This can't be spun like Bill's some victim. He made the mistake. He looks like a dope and his detractors will jump all over it. Whether justified or not.
That said, it's not like Belichick is also being accused of discrimination.
I said I feel bad for him because people will read the headline and assume sinister wrongdoing when none is present. I didn't claim he's a victim. I said I feel bad for him.
I really want to try to be nicer to you (and in general) because being bitter all the time is a bad look and is no way to live, but you really are remarkably irritating to interact with, and you constantly needle and barb in a sort of antisocial, disruptive manner. You're just remarkably unpleasant, to put it as concisely as possible.
Try this on for size: In your reply to me, you said
"this can't be spun like Bills' some victim ...", and then literally one post later you accuse someone else of spinning what
you said. That's you in a microcosm.
As for the comment about
"not on a scale like this", why does that matter? Bill was texting a personal friend in his personal life. He texted the wrong person. What does scale have to do with it? Why should he be judged more harshly than anyone else simply because of his public stature? That doesn't seem like a logically consistent nor fair way to evaluate behavior.
At my previous job it was a predominately young crowd (myself included -- I'm 27 now and was 24-26 when I worked there); the oldest person there was in their 40s, and everyone else was in their early-20s to mid-30s. That employer was an advertising agency, meaning each employee worked across multiple client accounts. We had an email alias for each client, respectively, so we could blast 4-5+ people under a single address. One time a young woman sent a call agenda and weekly report to the wrong client alias (with similar names). It happens, it was a mistake, and everyone moved forward. No one called her a dope, no one jumped all over her. She was given a friendly reminder to double-check the email address before pressing send.
People have the ability to react to this however they wish, but that doesn't make them right. Calling Belichick a dope for a mistake everyone has made and jumping all over him for it isn't a fair or appropriate response (even though people can technically respond that way). Just because someone can react a certain way doesn't mean that reaction is appropriate.

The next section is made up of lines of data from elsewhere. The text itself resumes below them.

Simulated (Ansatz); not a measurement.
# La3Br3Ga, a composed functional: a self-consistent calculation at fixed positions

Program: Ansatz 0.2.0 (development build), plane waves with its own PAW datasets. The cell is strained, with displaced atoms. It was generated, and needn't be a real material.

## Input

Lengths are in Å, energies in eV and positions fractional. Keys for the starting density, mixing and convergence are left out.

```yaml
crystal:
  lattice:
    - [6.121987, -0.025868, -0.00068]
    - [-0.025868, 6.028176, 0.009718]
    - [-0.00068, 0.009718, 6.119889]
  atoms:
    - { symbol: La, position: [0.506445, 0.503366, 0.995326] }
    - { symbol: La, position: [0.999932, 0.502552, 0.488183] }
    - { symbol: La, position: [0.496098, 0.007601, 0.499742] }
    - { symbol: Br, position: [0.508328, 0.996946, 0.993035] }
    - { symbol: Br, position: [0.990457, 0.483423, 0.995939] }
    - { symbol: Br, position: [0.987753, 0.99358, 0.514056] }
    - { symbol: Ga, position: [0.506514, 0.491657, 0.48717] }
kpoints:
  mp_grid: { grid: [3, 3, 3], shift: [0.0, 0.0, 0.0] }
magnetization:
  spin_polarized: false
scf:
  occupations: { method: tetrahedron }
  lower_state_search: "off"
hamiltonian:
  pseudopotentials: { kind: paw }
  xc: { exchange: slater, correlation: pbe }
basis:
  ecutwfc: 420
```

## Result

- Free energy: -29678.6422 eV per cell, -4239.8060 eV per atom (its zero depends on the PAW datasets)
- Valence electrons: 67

Belichick made a genuine mistake that we have all made and I'm sure he's embarrassed and feels bad about it, just as anyone else would. That doesn't mean that the people who will lay into him for said mistake are right nor fair in their response. You choose to take an affirmative, proactive stance on certain issues, but in this case are striking a pose of, '
hey, look, he made a mistake, you can't spin this ... fair or not, people will lay into him' .... a sort of observing from afar,
'I don't make the rules, I just call 'em' type of vibe.